Datasets
mismo.Datasets
An ordered, dict-like collection of tables of records.
All tables must have a column named 'record_id' that is globally unique. The dtype of the 'record_id' column must be the same in all tables. Besides that, the schema of the tables can be different.
This is a nice abstraction over the fact that some record linkage problems are deduplication, and thus involve only one table, while others are linkage, and involve two tables.
mismo.Datasets.names: tuple[str, ...]
property
The names of the underlying tables.
mismo.Datasets.shared_schema: ibis.Schema
property
The schema that all tables have in common.
Columns with conflicting types are omitted.
This is useful for operations that require the same schema in all tables, for example getting all the record_ids.
mismo.Datasets.tables: tuple[ir.Table, ...]
property
The underlying tables.
mismo.Datasets.__contains__(key: str | ir.Table) -> bool
Check if a table is in the collection by name or value.
mismo.Datasets.__getitem__(key: str | int) -> ir.Table
Get a table by name or index.
mismo.Datasets.__init__(tables: ir.Table | Iterable[ir.Table] | Mapping[str, ir.Table]) -> None
Create a new Datasets.
If tables
is Mapping, then it is used as-is.
If tables
is a single table, it is named "dataset_0".
If tables
is an iterable of tables, then we try to find their names by:
- calling get_name()
on each table. If that fails, then fall back to...
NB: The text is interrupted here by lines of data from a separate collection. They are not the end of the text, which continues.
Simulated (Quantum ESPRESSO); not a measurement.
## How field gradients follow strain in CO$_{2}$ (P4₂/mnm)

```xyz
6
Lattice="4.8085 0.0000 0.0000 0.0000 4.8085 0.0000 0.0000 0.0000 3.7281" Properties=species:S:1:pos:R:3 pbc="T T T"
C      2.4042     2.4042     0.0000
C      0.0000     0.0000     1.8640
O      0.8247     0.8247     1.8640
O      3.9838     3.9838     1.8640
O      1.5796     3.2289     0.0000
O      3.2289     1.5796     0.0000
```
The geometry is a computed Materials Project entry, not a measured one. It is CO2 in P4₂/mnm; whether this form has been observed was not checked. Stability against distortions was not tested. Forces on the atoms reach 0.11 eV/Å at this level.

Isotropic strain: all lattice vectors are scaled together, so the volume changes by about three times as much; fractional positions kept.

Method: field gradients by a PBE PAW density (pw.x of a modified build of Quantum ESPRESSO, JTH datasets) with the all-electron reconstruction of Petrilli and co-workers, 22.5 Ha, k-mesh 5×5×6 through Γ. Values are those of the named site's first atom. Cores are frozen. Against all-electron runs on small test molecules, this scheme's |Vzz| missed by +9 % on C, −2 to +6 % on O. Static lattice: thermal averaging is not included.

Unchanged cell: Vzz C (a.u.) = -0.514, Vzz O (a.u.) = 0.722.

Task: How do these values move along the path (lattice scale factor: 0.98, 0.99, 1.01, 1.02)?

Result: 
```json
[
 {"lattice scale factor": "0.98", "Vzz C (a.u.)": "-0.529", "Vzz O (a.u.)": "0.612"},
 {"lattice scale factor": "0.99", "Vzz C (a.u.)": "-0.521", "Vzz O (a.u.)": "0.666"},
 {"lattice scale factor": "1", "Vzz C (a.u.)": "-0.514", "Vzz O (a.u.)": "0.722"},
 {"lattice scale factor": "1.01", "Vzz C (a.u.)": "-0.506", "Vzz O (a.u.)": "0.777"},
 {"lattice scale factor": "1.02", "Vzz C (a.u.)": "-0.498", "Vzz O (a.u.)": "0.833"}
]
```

- using "left" and "right" for two tables
- using "dataset_i" otherwise
mismo.Datasets.__iter__() -> Iterable[ir.Table]
Iterate over the tables in the order they were added.
mismo.Datasets.__len__() -> int
The number of tables.
mismo.Datasets.all_record_ids() -> ir.Column
Return all unique record_ids from all tables.
mismo.Datasets.cache() -> Datasets
Return a new Datasets with all tables cached.
mismo.Datasets.filter(f: ibis.Deferred | Callable[[str, ir.Table], ir.Table]) -> ir.Table
Return a new Datasets with all tables filtered by f
.
mismo.Datasets.items() -> Iterable[tuple[str, ir.Table]]
The names and tables of the underlying tables.
mismo.Datasets.keys() -> Iterable[str]
The names of the underlying tables.
mismo.Datasets.map(f: ibis.Deferred | Callable[[str, ir.Table], ir.Table]) -> ir.Table
Return a new Datasets with all tables transformed by f
.
mismo.Datasets.unioned() -> ir.Table
Select the self.shared_schema
columns from all tables and union them.
mismo.Datasets.values() -> Iterable[ir.Table]
The underlying tables.